Some questions about searching

idstcv / GPU-Efficient-Networks

Apache License 2.0

191 stars 37 forks source link

Some questions about searching #6

Closed lucienne999 closed 3 years ago

lucienne999 commented 4 years ago

Hi, first of all, thanks for this interesting work. I have some questions about the searching method and results in this paper.

Could I understand the least square regression as this function: f(delta(depth), delta(width)) = dealt(A)? The situation of different kernel sizes and expand ratio is considered in the "Distillation" process?
In your settings, the search space of kernel size is {3,5}, DW-Block expand ration is {3,6,9}, BL-Block expand ratio is {0.5, 0.25}. However, the result of GENet, in which the kernel size all is 3, and the DW-Block expand ratio all is 3, the BL-Block expand ratio all is 0.25. This phenomenon is really weird. I'm looking forward to more analysis here.

Thx.

MingLin-home commented 3 years ago

Hi LicharYuan,

Thanks for the feedback!

For Q1, yes, you are right. For different kernel size and different expansion ratio, we consider them as different block types, which means that, they have their own least square regression coefficients respectively.

For Q2, we agree that the searching results are surprising to us too. Our conjecture is that k=3 is more well optimized in CUDA. For comparison, we trained many k=5 networks but did not obtain better results. For BL-Block, the expansion ratios are all 0.25. We believe there should be some connection between our searching results and the manually design ones which also use 0.25 (in most networks). In our unpublished experiments, we tried to manually set ratio=1/6 in BL-Blocks but never obtained better results. So this phenomenon is not simply because the searching bias but because some deeper unknown reason making 0.25 a preferred value.

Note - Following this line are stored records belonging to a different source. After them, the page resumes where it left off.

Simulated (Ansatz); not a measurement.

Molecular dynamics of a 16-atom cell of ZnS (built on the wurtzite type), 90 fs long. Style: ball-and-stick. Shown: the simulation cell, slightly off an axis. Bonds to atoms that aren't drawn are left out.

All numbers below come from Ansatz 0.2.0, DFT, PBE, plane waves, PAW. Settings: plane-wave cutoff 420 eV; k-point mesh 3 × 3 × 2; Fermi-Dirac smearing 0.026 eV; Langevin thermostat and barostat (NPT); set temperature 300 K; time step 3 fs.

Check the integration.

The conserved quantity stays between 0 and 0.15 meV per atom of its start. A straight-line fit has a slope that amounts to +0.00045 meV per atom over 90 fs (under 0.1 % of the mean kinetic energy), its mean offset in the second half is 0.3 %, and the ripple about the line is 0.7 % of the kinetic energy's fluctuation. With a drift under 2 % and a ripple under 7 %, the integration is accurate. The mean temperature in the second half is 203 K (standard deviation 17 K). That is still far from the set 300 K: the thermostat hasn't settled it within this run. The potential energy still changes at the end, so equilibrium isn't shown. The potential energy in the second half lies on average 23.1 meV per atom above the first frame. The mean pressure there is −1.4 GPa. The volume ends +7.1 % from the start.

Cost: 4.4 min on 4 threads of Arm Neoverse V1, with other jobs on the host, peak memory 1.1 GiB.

lucienne999 commented 3 years ago

Yes, All k=3 is reasonable. I think the result may depend on your searching method . Have you ever try to maually change one or two blocks parameters? for example, change the first the XX-BLOCK kernel size to 5 and channel to 40 for compensating the latency. Is that result still worse?

MingLin-home commented 3 years ago

Have you ever try to maually change one or two blocks parameters?

We did not manually change one or two blocks in our structures. We usually change all blocks in some principle way which is easier to explore.

lucienne999 commented 3 years ago

OK. It sounds like the searching method may not stable when the searching space becomes larger.....
Actually, the searching space with prior knowledge does help to search in my experiments. Looking forward to your next works!